Building a saga around that could be really cool if you like inner politics :slight_smile:


So RAW says there are a bunch of ways to assist in the lab without being Gifted and yet RAW unequivocally (leaving no doubt, unambiguously) says you need the Gift? That is contradictory. Even going only by ArM5 core rules familiars are not the only exception.

More precisely, you need the Gift or need to be closely tied to the Gift (used to have it but lost most of it, bound to it as a familiar) to assist in the lab. You can also help out even if not a technical lab assistant (forge-companions, slaves, servants) in other ways.

As for balance issues and the like, it should be noted that Leadership is already one of the most powerful things to have in the lab. This would make it even more so. Only the egos of magi keep it in check, but when you get to specific magi that can start to break down.


Being able to initiate even a limited form of the Gift... Now that would be a BIG gamechanger indeed.

Hmm, could have the Flaws taken in exchange be suitable to the Art... Fiery temper for Ignem, magical air for Vim, a tendency for destructiveness(either by choice or by "oops") for Perdo, being creative with the truth for Creo, severe curiousity for Intellego etc etc... :mrgreen:

More hierarchy. With "true" magi on top, then hedgies then these initiated ones with reduced rights.
I would very much prefer them to be able to cast Spontaneous as well, to avoid getting forced into being labslaves (their masters could then make sure they never learn any spells they could use to rebel or run away) as this could create a very nasty version of the order.

As long as it doesnt go "overboard" in that direction, i think the effect will be somewhat limited, simply because there wont be enough magi around who wants to take the time to initiate people.
I guess the order might go up in size by 50-100% or something though, which will probably be beneficial overall.

I think it likely that some magi or covenants would use it to make "special grogs", ranging anywhere from the mad scientist style to others simply offering a few reliable grogs "an upgrade".

"Grog, if you harvest those vis sources, I'll upgrade you to Grog 2.0 to show my gratitude" say the magus
Grog run for his life.

Grog to master: "Master, forgive my curiosity but if it's only a minor inconvenience why do you always pronounce the word ordeal as if it was spelled with a capital O?"

What are these plethora of potential lab assistants from the supplements?

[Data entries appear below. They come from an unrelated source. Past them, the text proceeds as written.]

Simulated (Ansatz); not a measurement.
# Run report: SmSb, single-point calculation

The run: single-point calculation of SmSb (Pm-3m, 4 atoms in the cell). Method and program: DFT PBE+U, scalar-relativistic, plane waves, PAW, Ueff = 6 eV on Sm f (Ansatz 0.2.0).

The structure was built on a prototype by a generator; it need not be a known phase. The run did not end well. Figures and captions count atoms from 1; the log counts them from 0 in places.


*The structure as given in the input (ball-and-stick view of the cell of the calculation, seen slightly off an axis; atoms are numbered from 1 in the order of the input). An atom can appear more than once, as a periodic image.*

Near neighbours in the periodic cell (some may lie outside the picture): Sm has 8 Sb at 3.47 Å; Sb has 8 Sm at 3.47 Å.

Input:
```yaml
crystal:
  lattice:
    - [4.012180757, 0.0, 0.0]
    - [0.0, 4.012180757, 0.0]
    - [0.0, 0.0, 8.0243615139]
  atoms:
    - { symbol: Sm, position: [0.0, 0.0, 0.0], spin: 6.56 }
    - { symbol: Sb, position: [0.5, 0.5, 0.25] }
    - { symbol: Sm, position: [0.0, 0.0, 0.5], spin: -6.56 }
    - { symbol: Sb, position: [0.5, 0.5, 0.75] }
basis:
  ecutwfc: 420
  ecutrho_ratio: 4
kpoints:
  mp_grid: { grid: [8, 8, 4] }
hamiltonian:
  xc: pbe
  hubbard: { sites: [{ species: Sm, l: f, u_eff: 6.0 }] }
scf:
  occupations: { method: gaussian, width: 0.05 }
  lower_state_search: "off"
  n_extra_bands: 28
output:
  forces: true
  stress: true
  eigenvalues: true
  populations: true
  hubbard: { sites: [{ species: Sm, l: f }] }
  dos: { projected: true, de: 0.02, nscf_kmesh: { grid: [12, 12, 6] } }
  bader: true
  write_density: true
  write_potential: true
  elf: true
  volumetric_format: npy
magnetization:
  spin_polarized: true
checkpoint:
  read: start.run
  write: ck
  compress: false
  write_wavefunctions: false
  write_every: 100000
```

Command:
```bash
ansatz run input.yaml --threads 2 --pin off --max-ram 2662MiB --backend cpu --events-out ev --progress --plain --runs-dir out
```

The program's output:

I can't say it's a plethora, but here are the non-Gifted persons/animals bonuses of which I'm aware. The first three are clear exceptions, while the later ones are similar but not exactly "assistants" in the lab.

ArM5 - Familiars, Failed Apprentice
HoH:MC - Becoming (you've lost the Gift but can still do lab work), Forge-Companions
Covenants - Menagerie, Slaves, Servant, Lesser Horde, Greater Horde, working on the laboratory


Failed apprentice statement is not necessarely an exception: if your failed apprentice has 3 major supernatural virtues and 1 minor, he may be failed because the parens didn't open him.
He still have the gift.

There are IMO two kind of failed apprentice:

  • those without the gift (but magical air, for example), which canno't help ("may help" => may not, too)
  • those with the gift => they can help.


I have, since the original 4th ed Mysteries came out, run sagas where is was possible to intitiate The Gift.

In my sagas, we generally conceived it as created an unoffical heirarchy between Gifted and Initiated magi... mostly because the Ordeals required to become an Initiated magus usually involved gain a lot of Hermetic flaws. The Initiaited were thus considered magically inferior to the Gifted. Also, Initiated magi typically started their apprenticeships later in life and were older in a mundane sense, but much younger in a hermetic sense.

Depending on the saga, I've tossed back and forth on how this plays out within the Order.

In one saga, such initations have been know for a long time and Initiated magi outnumber Gifted magi in the Order. Generally, the initiated are drawn from the educated classes and are clerks, scribes and/or university students before they are intitated and start their hermetic apprenticeship. Gifted magi are seen as prodgedies, rare and remarkably talented... but often lacking the basic social and academic skills of their initiated sodales.

In another saga, Gifted magi were the norm and Initated magi were considered a bare step up from hedge wizards, crippled by the ordeals needed to awaken their Gift and socially stimatized within the Order. Initaites were usually talented or "valued" in some other way, prompting the initiation. We had a couple of magi who initiated their own children, out of love and desire to pass on their skills.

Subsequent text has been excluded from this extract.